One again we managed to take art out of the four walls that host our fair at the COAM to turn Madrid into an open-air canvas soaking creativity. Emblematic murals created by national and international number one artists, and supported by the Madrid City Council and in partnership with Montó Pinturas, to make our city a happier place. You'll get used to walking around looking up... You never know where our next mural might be.
Welcome to the Montó-Urvanity Walls Program 2021!
About Helen Bur
Helen Bur, a British international artist based in London, is an expert urban muralist whose large-scale public interventions evoke social themes always related to the contemporary history of the place where they are located.

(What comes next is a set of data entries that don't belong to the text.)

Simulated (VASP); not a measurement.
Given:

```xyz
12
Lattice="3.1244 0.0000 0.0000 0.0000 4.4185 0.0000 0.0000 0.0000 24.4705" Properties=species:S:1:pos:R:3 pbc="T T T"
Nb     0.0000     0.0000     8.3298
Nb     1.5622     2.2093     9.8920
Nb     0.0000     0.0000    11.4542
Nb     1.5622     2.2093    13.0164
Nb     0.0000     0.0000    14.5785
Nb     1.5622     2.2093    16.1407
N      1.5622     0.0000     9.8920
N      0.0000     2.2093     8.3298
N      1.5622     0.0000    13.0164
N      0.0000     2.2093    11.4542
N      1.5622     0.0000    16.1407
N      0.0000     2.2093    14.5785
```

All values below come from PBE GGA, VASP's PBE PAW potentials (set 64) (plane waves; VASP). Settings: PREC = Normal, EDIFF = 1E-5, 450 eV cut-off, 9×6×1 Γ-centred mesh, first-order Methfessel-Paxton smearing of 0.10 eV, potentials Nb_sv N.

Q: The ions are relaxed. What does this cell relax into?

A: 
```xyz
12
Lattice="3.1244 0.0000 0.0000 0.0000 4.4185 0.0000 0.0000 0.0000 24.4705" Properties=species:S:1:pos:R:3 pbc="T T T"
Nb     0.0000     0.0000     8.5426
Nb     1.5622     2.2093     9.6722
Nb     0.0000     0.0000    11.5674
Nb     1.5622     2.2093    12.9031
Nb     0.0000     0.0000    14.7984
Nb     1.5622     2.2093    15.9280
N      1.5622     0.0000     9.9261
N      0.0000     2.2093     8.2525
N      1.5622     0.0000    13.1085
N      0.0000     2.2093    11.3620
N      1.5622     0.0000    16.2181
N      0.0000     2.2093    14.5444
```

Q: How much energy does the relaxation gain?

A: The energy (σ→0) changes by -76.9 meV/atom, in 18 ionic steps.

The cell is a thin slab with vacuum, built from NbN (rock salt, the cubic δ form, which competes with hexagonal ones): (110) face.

She has participated in numerous international urban art festivals. Her work stands out for a realistic and captivating style full of textures and expressiveness. Her figures, often depicted in motion and captured in action, have the power to create an instant bond with the viewer. She also has works on canvas, created in the temporary workshops in which she sets up between trips, also dealing with issues related to contemporary social narrative.
About Case Maclaim
Until Case Maclaim got involved, street art was characterized by a rather cartoonish style with a predilection for typography. At the end of the 20th century, the German artist put a surprising end to this trend with his Maclaim Crew. Considered the godfather of photorealistic street art, he managed to blur the border between graffiti and painting; his works ooze movement through the depiction of hands - a key element of his work.
He began painting in 1995 and since then his artistic production has reached the streets of more than 20 countries, leaving his mark with his hand paintings. His works convey a strong visual message of movement and unity through superimpositions of hands in different positions; this movement is not only intended to be the representation of the physical movement of the body, but also of political and social action.
About Jorge Rodríguez - Gerada
Rodriguez-Gerada’s portraits, performed as murals or as terrestrial interventions that can be seen from space, more than the artist’s mark, reflect other people’s imprints. They are part of a memory that refuses to solely be a passing signal.
Although it has always been based in cities, urban art hasn’t always belonged to the citizens. Jorge Rodriguez-Gerada has changed this and has given it a new condition. He has achieved this because his work is not made solely for “urbanites.” Above all, it is truly aimed at the citizenship that is forced to live, and above all, forced to transform the beast that is the City in the 21st century.
Jorge Rodriguez-Gerada has his own singular space in contemporary art. From his arrival in the nineties with Culture Jamming to his recent Terrestrial Series, his has been a “lateral” road, branded by his constant going against the flow. His work hasn’t left behind the classical arguments of the urban art practice, but he has moved away from some of its most common mistakes: the egotistical excess of graffiti, the loudness and the invasive aesthetics, to move into a calmer and more reflective space.